Tuesday, September 19, 2017

Summary of Findings:  Decision Tree
(Intelligence Application: 2.5 Of 5 Stars)
(Operational Application: 4 Of 5 Stars)

Note: This post represents the synthesis of the thoughts, procedures and experiences of others as represented in the articles read in advance (see previous posts) and the discussion among the students and instructor during the Advanced Analytic Techniques class at Mercyhurst University in September 2017 regarding Decision Tree as an Analytic Technique specifically. This technique was evaluated based on its overall validity, simplicity, flexibility and its ability to effectively use unstructured data.
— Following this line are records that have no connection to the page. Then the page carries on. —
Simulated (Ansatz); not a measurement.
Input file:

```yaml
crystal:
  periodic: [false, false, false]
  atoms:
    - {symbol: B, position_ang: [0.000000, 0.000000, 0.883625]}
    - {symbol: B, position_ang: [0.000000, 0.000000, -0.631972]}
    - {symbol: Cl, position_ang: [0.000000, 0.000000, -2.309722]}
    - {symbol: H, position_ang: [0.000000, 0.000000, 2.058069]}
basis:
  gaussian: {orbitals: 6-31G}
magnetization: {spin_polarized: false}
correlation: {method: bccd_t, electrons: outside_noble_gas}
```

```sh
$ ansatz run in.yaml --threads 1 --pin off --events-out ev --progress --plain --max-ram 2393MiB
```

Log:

Decision tree analysis is a flexible method of quantifying possible decisions via branching values based off of simple arithmetic. It is a decision support tool that uses a tree-like graph or model of decisions and their possible consequences, including chance event outcomes, resource costs, and utility. Although it is more commonly used as an operational method, it can be used to estimate possible decisions of rival organizations.
  • Provides a clear visual representation of all possible decisions
  • Cost-effective for the company or organization
  • Easy to implement post-data verification
  • Easy to communicate it to the decision maker
  • Can be used to determine probabilities of different options or outcomes
  • Can be used for both quantitative and qualitative data
  • It can be combined with other analytical technique
  • Can be easily modified if new alternatives are found
  • Decision trees are extremely data dependent. Without reliable data, final estimates can be skewed
  • Tends to be more of an operational method
  • Becomes increasingly more complex as more decisions are implemented
  • Allows for mirror imaging bias if complete data is not provided
  • Expectation vs. reality: outcomes based off of actual decisions made may not be the same as predicted outcomes
  • Assumes the creator of the decision tree knows all possible variables

  1. Decide on a question you are trying to answer
  2. Define the problem or decision that is in question
  3. Start with a box or square that contains the decision you are trying to answer
  4. Gather relevant background data along with all desired or possible outcomes
  5. Begin to draw lines or branches out from your original question for each of the decisions you came up with, one branch for each possible choice
  6. Associate the costs of implementation of each decision
  7. Add the possible outcomes of these decisions and then assign probabilities (the probabilities must equal 100% to account for all possible outcomes)
  8. Assigned projected gains or losses to the projected outcomes
  9. Multiply the probability of each outcome with the outcomes projected gain or loss
  10. Add these values together for each outcome associated with that particular decision
  11. Choose decision with optimal outcomes based on equations

Application of Technique:
To demonstrate the application of the decision tree methodology, the class was led through two individual trees to understand the mechanisms. The first decision tree was a simplistic version of whether to invest in a candy cart or a lemonade stand. The class learned the fundamentals of a decision tree by examining the different components and their interactions. Generic values were substituted in for the example to emphasize the process of how to calculate the expected desired outcome.

Following the basic introduction to decision trees, the class undertook a more complex tree and calculated the expected desired outcome of a marketing company. The possible decisions included cutting costs, increased advertising, or to do nothing. Two new concepts: null decision and cost implementation were introduced in the second tree. Null decision would be selected if all other results came back negative. Cost implementation is the cost subtracted from the income shown for each decision.